Massively Parallel Linux Laptops, Workstations and Clusters with CUDA

Robert Farber

Issue #175, November 2008

Use an NVIDIA GPU or a cluster of them to realize massive performance increases.

NVIDIA's CUDA (Compute Unified Device Architecture) makes programming and using thousands of simultaneous threads straightforward. CUDA turns workstations, clusters—and even laptops—into massively parallel-computing devices. With CUDA, Linux programmers can address real-time programming and computational tasks previously possible only with dedicated devices or supercomputers.

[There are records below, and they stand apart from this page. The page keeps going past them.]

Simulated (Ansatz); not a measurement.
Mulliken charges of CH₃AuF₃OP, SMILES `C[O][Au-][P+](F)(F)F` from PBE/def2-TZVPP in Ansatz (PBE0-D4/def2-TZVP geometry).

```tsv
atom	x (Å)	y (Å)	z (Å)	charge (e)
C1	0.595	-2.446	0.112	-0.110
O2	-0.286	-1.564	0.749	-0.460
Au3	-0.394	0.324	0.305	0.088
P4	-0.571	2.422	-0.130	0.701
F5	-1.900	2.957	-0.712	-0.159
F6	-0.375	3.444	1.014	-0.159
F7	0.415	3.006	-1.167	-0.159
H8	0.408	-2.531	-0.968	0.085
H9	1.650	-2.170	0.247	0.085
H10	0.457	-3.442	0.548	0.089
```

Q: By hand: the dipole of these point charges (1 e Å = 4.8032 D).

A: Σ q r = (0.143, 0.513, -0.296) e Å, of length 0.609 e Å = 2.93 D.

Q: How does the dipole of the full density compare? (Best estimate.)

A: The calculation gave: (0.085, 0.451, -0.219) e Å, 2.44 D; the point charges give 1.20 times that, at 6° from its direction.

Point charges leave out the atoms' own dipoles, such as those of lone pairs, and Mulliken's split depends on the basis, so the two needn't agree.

Do you want to use hundreds of processing cores with Linux today? If so, take a look at running CUDA on the NVIDIA graphics processor in your Linux system. CUDA is a way to write C code for various CUDA-enabled graphics processors. I have personally written a C language application that delivers more than 150GF/s (billion floating-point operations per second) on a Linux laptop with CUDA-enabled GPUs. That same application delivers many hundreds of GF/s on a workstation and teraflop performance on a Linux cluster with CUDA-enabled GPUs on each node!

Do you need to move lots of data and process it in real time? Current CUDA-enabled devices use PCI-E 2.0 x16 buses to move data around quickly between system memory and amongst multiple graphics processors at GB/s (billion bytes per second) rates. Data-intensive video games use this bandwidth to run smoothly—even at very high frame rates. That same high throughput can enable some innovative CUDA applications.

One example is the RAID software developed by researchers at the University of Alabama and Sandia National Laboratory that transforms CUDA-enabled GPUs into high-performance RAID accelerators that calculate Reed-Solomon codes in real time for high-throughput disk subsystems (according to “Accelerating Reed-Solomon Coding in RAID Systems with GPUs” by Matthew Curry, Lee Ward, Tony Skjellum and Ron Brightwell, IPDPS 2008). From their abstract, “Performance results show that the GPU can outperform a modern CPU on this problem by an order of magnitude and also confirm that a GPU can be used to support a system with at least three parity disks with no performance penalty.” I'll bet the new NVIDIA hardware will perform even better. My guess is we will see a CUDA-enhanced Linux md (multiple device or software RAID) driver in the near future. [See Will Reese's article “Increase Performance, Reliability and Capacity with Software RAID” on page 68 in this issue.]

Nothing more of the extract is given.